My January was packed and I am just now getting a chance to feel that urge to get organized and start the new year off on the right foot!  I cleared out my entire email inbox yesterday.  I’m going to repeat that!  I CLEARED OUT MY ENTIRE INBOX!  The last time that happened was two years ago.  So now, my inbox is nearly empty (less than 15 emails sitting in there just waiting to be archived), but it seems as though I’ve got some photos to sort through (yikes)!  In my sorting and organizing, there are a couple of dishes that were ignored and never made it into a post, so this is a Throwback Dish – as in I cooked it sometime in the last year…and am just now getting around to posting it!

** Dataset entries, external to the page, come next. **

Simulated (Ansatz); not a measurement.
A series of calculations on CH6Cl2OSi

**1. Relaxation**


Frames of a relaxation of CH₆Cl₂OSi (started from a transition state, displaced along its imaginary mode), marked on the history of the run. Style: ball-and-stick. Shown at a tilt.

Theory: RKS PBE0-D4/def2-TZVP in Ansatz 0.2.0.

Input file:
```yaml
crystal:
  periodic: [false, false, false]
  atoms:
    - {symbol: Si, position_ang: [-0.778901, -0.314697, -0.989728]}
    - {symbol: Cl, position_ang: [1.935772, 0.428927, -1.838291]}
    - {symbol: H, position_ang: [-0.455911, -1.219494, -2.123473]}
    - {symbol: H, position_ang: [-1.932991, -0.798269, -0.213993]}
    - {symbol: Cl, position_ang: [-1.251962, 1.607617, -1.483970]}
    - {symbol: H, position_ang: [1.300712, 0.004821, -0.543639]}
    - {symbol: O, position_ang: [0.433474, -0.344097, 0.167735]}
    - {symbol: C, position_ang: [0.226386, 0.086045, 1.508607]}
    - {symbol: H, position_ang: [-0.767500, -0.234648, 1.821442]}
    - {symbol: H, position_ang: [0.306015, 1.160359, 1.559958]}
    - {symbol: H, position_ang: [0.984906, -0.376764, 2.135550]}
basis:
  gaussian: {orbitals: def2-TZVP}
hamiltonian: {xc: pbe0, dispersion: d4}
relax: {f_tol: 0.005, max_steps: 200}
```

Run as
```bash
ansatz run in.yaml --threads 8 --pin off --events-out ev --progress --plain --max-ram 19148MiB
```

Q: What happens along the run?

Deb over at Smitten Kitchen posted this last fall while I was visiting my brother and his family in Portland, OR…it was too much to resist!  (disclosure – cell phone pics – please excuse!)

Mosaic Apple Tart with Salted Caramel

Tart base
14-ounce package puff pastry, defrosted in fridge overnight
3 large or 4 medium apples (about 1 1/4 pounds)
2 tablespoons granulated sugar
2 tablespoons unsalted butter, cold, cut into small bits

Salted caramel glaze
1/4 cup granulated sugar
2 tablespoons unsalted butter (or salted, but then ease up on the sea salt)
1/4 teaspoon flaky sea salt (or half as much table salt)
2 tablespoons heavy cream

Heat the oven to 400°F.  Line a half sheet pan with parchment paper and roll out your puff pastry dough to about the size of your sheet pan, use flour to prevent the pasty from sticking to your counter.

Peel your apples, core them and cut them in half.  Slice the apple halves thinly…a mandoline makes quick work of this…or slice thinly with a knife.  Now…the puzzle begins.  Starting on the outer edge, lay the apples around the border slightly overlapping each other, spiraling inward until you reach the center.  We  didn’t fit every apple slice in after circling in, so we went around and tucked in the extra slices wherever the tart needed them.  Sprinkle the apples with 2 tablespoons of butter and then dot with the butter.

Bake for 30 minutes, the edges of the tart should have started to brown a bit.  The tart will look dry – don’t worry…you’re fixing this problem with the salted caramel!  

About 10 minutes before the tart comes out of the oven, start the caramel.  In a saucepan, melt 1/4 cup of sugar over medium high heat, continue cooking it until it is coppery in color.  

 Off the heat, add the sea salt and butter and stir until the butter melts and is incorporated. Add the heavy cream and return to the stove over medium heat. Cook, stirring constantly, until you have a lovely, bronzed caramel syrup, just another minute, two, tops. Set aside until needed. You may need to briefly rewarm it to thin the caramel before brushing it over the tart.

After the tart has baked, transfer it to a cooling rack, but leave the oven on. Using very short, gentle strokes, and brushing in the direction that the apples fan to mess up their design as little as possible, brush the entire tart, including the exposed pastry, with the salted caramel glaze. 

Return the apple tart to the oven for 5 to 10 more minutes, until the caramel glaze bubbles. You should let the tart cool completely before serving…but I won’t tell!  Serve it up plain or give it a scoop of ice cream or a dollop of whipped cream.  

Very delicious right after it came out of the oven topped with the salted caramel sauce…but equally good the next day, and the day after as well.  I may have had a slice whenever I walked through the kitchen.  It also tasted even sweeter since I had some little hands helping me lay out all the apples thanks to my niece!